At his arraignment in March, Darrell Brooks, 40, pleaded not guilty to the more than six dozen felony and misdemeanor charges he faces for allegedly killing six and injuring dozens when he plowed his car into the Christmas parade held annually in Waukesha.

But at the close of a three-hour hearing in Waukesha County Circuit Court on Monday, Jeremy Perri, one of Brooks’ defense attorneys, mentioned that his client plans to change his plea to include the mental defect aspect. The prosecution, led by Waukesha County District Attorney Susan Opper, did not object, and arrangements were begun to get Brooks evaluated by a court-approved doctor once his plea change is official.

Most of Monday’s hearing was dedicated to Brooks’ bid not to be tried in Waukesha. The suspect’s defense team filed a motion one day before his arraignment to move their client’s case out of the Milwaukee suburb due to widespread media coverage, impassioned community response, large numbers of victims and first-hand witnesses, social media buzz and other factors surrounding the case that raise constitutional issues for Brooks.

Perri reiterated these arguments on Monday, saying the Christmas parade tragedy has become more than just a high-profile case for local residents but something they are confronted with daily, including through community events, fundraisers, signs and functions of groups like Waukesha Strong, an entity whose Facebook group has around 6,600 members.

Opper offered that rigorous voir dire and other screening processes are enough to empanel an impartial 16-member jury out of the more than 1,500 people that responded to a jury questionnaire sent out earlier this year. The prosecutor said “there hasn’t been anything unfair or prejudicial to Mr. Brooks overall in the community’s response,” to the crash.

Citing U.S. Supreme Court precedent—including Sheppard v. Maxwell, a case involving the right to a fair trial balanced amid intense media coverage, and the high court’s recent decision in the Boston Marathon bombing case that in part affirmed how the trial court vetted jurors—as well as state court case law, Waukesha County Circuit Court Judge Jennifer Dorow found moving Brooks’ trial out of Waukesha was unnecessary to give him a fair trial and denied his motion.

Regarding the media scrutiny of Brooks’ case, Dorow found “in general, the nature of the publicity has been factual and objective…and not an attempt to influence public opinion on the guilt or innocence of Mr. Brooks.” Jurors “need not be ignorant or a blank slate” in order to be impartial, Dorow said, and she assured that further screening processes will be adequate to protect Brooks’ constitutional rights at his trial, which is scheduled to begin on Oct. 3.

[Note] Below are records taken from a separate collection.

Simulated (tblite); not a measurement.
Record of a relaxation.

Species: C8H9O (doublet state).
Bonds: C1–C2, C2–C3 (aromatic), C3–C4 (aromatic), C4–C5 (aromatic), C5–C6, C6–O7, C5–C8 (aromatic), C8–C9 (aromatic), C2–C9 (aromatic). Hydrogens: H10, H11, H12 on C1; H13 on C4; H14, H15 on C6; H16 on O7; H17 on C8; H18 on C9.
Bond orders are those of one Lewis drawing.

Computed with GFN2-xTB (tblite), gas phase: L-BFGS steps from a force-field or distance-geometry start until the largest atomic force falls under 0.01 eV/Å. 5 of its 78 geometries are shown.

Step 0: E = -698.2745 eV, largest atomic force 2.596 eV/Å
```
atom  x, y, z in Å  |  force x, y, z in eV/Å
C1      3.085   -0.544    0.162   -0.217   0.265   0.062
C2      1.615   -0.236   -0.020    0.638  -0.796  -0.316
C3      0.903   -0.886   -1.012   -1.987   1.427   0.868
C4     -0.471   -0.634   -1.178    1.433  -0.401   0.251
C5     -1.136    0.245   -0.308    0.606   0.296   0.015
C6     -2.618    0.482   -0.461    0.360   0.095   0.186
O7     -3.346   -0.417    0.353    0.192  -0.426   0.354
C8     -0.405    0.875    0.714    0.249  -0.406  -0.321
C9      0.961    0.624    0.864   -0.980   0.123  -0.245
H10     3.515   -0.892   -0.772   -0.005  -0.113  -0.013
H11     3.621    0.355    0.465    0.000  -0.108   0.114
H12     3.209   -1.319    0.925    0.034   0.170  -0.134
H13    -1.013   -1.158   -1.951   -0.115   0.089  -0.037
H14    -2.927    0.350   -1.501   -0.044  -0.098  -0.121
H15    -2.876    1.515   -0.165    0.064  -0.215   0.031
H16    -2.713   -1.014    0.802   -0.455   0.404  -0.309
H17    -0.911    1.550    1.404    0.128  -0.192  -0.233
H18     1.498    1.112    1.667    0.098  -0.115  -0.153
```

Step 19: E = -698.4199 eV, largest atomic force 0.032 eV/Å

Dorow partially granted the defense’s motion to sequester the jury for their client’s trial. She cited how the jury was handled in the politically charged trial of Kyle Rittenhouse—jurors then were kept anonymous to the public, securely transported to and from court daily, and sequestered at the courthouse during court days and allowed to go home at the end of the day—as a successful model upon which to base Brooks’ days in court.

Brooks is alleged to have driven his red Ford Escape down Main Street in Waukesha during its annual Christmas parade on the afternoon of Nov. 21, striking dozens of participants and spectators and killing six people, including a child.

The six deceased victims were identified as Virginia Sorenson, 79; LeAnna Owen, 71; Tamara Durand, 52; Jane Kulich, 52; Wilhelm Hospel, 81; and Jackson Sparks, 8.

Brooks’ charges include the five counts of first-degree intentional homicide in the Waukesha County District Attorney’s offices’ initial criminal complaint, a sixth homicide for Sparks added later, and more than 70 other counts in an amended complaint.

Police witnesses have testified that Brooks ignored officers shouting at him to stop as he slowly drove through the parade staging area, then increased speed through the parade route while sometimes driving in a “zigzagging motion” as if intentionally aiming for people. Reported injuries to victims range from road rash to skull fractures and other blunt force trauma.

Brooks’ attorneys have posited that he may have been unable to leave the parade route because it was blocked off, and he may have been swerving to avoid hitting people, not intentionally hit them. Brooks allegedly told officers after his capture that he didn’t mean to kill anybody.

The suspect also faces felony bail jumping and battery domestic abuse charges stemming from an alleged altercation he had with his girlfriend—whom he was barred from contacting under bail conditions in a Milwaukee felony case—at a park near the parade route before the crash.

Brooks is accused of felony witness intimidation and bail jumping in a Milwaukee County Circuit Court complaint filed in December, which says he threatened his girlfriend with retribution if she did not retract statements she made to police in a different felony case in which he is charged with intentionally running her over with his car—the same car he allegedly used in the parade crash.

Brooks faces life imprisonment without parole if convicted of one of the homicide charges he faces. He remains imprisoned at the Waukesha County Jail on $5 million bail ahead of his trial.